Should that continue, McDonald's will put coolers full of Coca-Cola's products as well as competing brands in its restaurants.
"This could let competitors get a foot in the door at McDonald's," said Morningstar food and beverage analyst Matthew Reilly. "And if you're Coca-Cola, you don't like seeing anyone else's feet there."
The only non-Coca-Cola soft-drink beverages McDonald's now sells are Dr. Pepper and Diet Dr. Pepper. With the exception of milk, juice and coffee, all McDonald's beverages are fountain drinks.
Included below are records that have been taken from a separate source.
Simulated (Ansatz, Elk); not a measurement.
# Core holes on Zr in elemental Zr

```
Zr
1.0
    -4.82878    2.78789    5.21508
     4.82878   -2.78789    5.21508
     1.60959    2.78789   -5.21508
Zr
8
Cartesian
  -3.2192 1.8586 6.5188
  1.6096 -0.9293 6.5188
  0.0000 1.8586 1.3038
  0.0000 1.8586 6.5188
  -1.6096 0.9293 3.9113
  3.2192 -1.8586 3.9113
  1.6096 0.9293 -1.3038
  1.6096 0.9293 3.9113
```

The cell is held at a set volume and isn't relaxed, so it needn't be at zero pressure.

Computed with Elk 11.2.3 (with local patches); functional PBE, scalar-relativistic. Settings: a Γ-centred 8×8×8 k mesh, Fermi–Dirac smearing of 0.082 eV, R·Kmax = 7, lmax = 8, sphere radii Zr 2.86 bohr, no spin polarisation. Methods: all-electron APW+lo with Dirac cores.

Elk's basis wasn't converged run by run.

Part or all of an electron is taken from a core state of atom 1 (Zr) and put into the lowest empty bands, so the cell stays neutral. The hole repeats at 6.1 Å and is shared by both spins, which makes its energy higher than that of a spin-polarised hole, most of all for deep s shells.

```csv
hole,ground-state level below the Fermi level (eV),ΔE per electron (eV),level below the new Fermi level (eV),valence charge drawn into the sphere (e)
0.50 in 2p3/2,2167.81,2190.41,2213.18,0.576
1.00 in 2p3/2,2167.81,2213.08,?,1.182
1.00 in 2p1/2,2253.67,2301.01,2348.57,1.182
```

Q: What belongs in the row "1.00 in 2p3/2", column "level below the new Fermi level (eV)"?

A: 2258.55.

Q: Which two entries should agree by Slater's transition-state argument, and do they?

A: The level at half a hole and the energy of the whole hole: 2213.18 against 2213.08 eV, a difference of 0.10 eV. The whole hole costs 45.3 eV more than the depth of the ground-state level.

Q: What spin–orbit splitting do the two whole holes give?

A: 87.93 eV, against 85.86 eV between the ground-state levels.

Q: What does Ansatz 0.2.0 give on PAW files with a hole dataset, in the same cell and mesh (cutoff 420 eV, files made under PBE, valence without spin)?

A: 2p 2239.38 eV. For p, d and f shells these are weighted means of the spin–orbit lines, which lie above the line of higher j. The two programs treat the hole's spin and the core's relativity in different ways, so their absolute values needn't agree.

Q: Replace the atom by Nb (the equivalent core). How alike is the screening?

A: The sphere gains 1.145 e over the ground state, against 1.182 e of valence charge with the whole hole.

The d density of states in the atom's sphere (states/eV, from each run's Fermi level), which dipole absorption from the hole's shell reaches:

At the Texas test sites, coolers both behind and in front of the counters are carrying bottles of core Coca-Cola brands such as Coke Classic and diet Coke, as well as cans of the Dr. Peppers. Other Coca-Cola products sold in cans include Vault, Full Throttle and Tab Energy. Coca-Cola's Powerade and Dasani waters also are being sold in bottles.
"We are looking at customers' favorites," Alvarez said of the types of beverages McDonald's is testing and considering. He is searching across all brands, but was quick to note that "Coke is our preferred supplier."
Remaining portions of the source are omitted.